I watched a video of Scott Meyers about universal references and he told that anytime when you use a universal reference, you must forward it like that:
template<typename T>
auto func(T &&a) { return ++std::forward<T>(a); }
Then with deducing this we have:
auto member_func(this auto &&self) { return self.member_variable; }
Where is the std::forward<???>(self).member_variable here? What I missed?
Generally the forwarding reference in the explicit object parameter should be forwarded just as any other forwarding reference:
auto member_func(this auto &&self) {
return std::forward<decltype(self)>(self).member_variable;
}
In general there is nothing different here from other forwarding references. You didn't state where you got the code from, so I can't tell why the author decided to not forward or whether it is a problem in this specific instance.
However, because this is the explicit object parameter of a member function, you typically can assume what type self will have, contrary to most forwarding references in general function templates. It will be the type of the class in which it is written or a derived class type.

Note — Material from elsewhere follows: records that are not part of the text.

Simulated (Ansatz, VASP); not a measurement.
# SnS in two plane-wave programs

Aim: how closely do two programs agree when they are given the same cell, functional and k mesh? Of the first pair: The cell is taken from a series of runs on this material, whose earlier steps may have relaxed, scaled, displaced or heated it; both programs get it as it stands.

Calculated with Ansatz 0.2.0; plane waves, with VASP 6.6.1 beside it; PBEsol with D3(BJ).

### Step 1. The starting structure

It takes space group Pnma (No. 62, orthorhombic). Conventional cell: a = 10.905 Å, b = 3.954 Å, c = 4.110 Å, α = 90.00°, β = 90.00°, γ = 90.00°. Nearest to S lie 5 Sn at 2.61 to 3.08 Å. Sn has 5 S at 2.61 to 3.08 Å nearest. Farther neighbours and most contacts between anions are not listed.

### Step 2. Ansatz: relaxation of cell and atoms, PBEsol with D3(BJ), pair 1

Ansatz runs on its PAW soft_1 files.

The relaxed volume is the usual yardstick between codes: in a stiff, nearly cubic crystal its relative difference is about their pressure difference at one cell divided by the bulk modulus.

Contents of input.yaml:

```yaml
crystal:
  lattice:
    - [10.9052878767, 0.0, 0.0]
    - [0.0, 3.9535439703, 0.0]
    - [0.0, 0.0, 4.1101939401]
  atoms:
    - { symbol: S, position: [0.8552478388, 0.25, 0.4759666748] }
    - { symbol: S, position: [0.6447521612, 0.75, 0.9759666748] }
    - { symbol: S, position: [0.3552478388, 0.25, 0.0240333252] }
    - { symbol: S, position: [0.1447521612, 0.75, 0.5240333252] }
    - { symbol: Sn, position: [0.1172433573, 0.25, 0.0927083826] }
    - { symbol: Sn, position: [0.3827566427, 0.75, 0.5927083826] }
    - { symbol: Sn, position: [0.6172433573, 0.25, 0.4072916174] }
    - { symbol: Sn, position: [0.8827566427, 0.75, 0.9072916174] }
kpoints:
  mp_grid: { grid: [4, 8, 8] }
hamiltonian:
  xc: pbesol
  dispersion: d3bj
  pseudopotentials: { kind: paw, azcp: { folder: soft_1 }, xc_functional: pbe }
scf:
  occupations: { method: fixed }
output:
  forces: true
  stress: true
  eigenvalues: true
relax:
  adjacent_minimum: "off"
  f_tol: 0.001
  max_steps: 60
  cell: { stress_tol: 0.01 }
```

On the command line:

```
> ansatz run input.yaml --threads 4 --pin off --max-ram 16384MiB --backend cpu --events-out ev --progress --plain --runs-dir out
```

In that case it is reasonable to assume that member_variable will refer to the member member_variable declared in the same class. And you know what type that member has.
Now suppose it looks like this:
struct A {
int member_variable;
auto member_func(this auto &&self) { return self.member_variable; }
};
Then the type of self.member_variable can reasonably be assumed to be int and for int it makes absolutely no difference whether it is returned by-value (auto) from a lvalue or rvalue expression. The std::forward call would be known to be without effect.
Problems with this:
The member function is not constrained to the class type in which it appears itself. If the class type is not marked final or the member function declared private, then it could be possible that it will be called on a derived class type that also defines a member_variable of a different type. That would be found for return self.member_variable; and it could have a type where forwarding could make a difference, e.g. std::string.
However, it is not obvious to me that the author of the code considered that scenario, or whether they actually want to always return the member_variable of the class itself. In that case it should be self.A::member_variable or something along this way. There are still issues with multiple inheritance and private inheritance in that case. (There is a solution for private inheritance though.)
If the forwarding reference is not forwarded, then there is no point to have the explicit object parameter be this auto&& in this case at all. It could simply be declared as this const auto& or this const A&, which would also avoid the issue mentioned above. In fact it could then simply be a normal non-static member function without explicit object parameter.
Because function pointers to explicit member functions can be formed, it is possible to call the member function indirectly through such a pointer with any other type for self. Similarly, an implicit conversion to any type can be forced by explicitly specifying the template argument for the auto type. However, these are not normal use cases and the function probably doesn't need to consider them.
Also, in general it is important to remember what using std::forward means. Naively applying std::forward to any appearance of a variable that is a forwarding reference is wrong. The std::forward causes the expression to which it is operand to (potentially) consume the object's state. It can generally only be applied once in the function body and afterwards the object shouldn't be used anymore.
In case of a member access expression like
return std::forward<decltype(self)>(self).member_variable;
it is a bit different: Here std::forward causes potential consumption of only the member_variable member. The remaining members are still guaranteed to be in their previous state. So it is possible to apply std::forward once for each member individually.